在 2012年4月11日 下午7:22,Richard W.M. Jones <rjones@redhat.com> 写道:
On Wed, Apr 11, 2012 at 12:01:55PM +0100, Daniel P. Berrange wrote:
On Wed, Apr 11, 2012 at 06:41:34PM +0800, Zhihua Che wrote:
BTW, Does libvirt supply any function which can return the process identifier of the domain?
No, we don't consider the PID of the QEMU process to be part of the public API, since that is a hypervisor specific implementation detail. Why do you want to know that ? Maybe there is some API you can use to get do the same thing
I agree with Dan that you're probably doing it for the wrong reasons and shouldn't need to know the PID.

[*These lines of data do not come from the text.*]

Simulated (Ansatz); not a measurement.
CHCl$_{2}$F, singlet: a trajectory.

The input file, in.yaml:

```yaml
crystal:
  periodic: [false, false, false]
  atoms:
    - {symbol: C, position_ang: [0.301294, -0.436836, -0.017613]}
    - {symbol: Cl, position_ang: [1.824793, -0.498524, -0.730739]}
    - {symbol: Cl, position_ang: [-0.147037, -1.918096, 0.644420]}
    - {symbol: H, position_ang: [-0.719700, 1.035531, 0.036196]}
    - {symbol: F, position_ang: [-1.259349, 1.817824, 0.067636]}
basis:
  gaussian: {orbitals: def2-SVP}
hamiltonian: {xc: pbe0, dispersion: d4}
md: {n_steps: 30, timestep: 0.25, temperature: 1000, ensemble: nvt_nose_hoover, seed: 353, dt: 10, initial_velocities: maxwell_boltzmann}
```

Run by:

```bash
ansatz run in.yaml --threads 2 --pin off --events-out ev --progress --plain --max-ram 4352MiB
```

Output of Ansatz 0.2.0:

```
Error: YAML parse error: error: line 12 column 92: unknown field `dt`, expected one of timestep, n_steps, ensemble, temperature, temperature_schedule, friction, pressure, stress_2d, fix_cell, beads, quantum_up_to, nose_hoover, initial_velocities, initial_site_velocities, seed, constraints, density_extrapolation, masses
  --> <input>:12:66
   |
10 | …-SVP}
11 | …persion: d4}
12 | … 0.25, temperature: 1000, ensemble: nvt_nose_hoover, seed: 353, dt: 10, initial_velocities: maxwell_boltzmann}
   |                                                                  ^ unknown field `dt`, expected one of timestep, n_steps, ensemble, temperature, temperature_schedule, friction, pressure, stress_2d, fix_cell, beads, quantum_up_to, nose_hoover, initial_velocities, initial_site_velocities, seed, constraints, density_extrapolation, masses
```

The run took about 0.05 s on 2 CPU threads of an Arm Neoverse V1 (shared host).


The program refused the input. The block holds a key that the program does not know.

Yes, I know this is not reasonable, I just wanna try my luck.:( I just wonder if I could distinguish the VM process and non-VM process.
Nevertheless, it's pretty simple to map a running domain name to a qemu PID, by parsing the '-name' parameter from the process list. eg the following works for simple names (no spaces, metachars etc):
$ sudo virsh list --all Id Name State ---------------------------------- 2 builder-rhel6 running
$ ps ax | grep '[-]name builder-rhel6' | awk '{print $1}' 2311
Rich.
Yeah, I tried a similar way and just worried what if someone faked a VM process.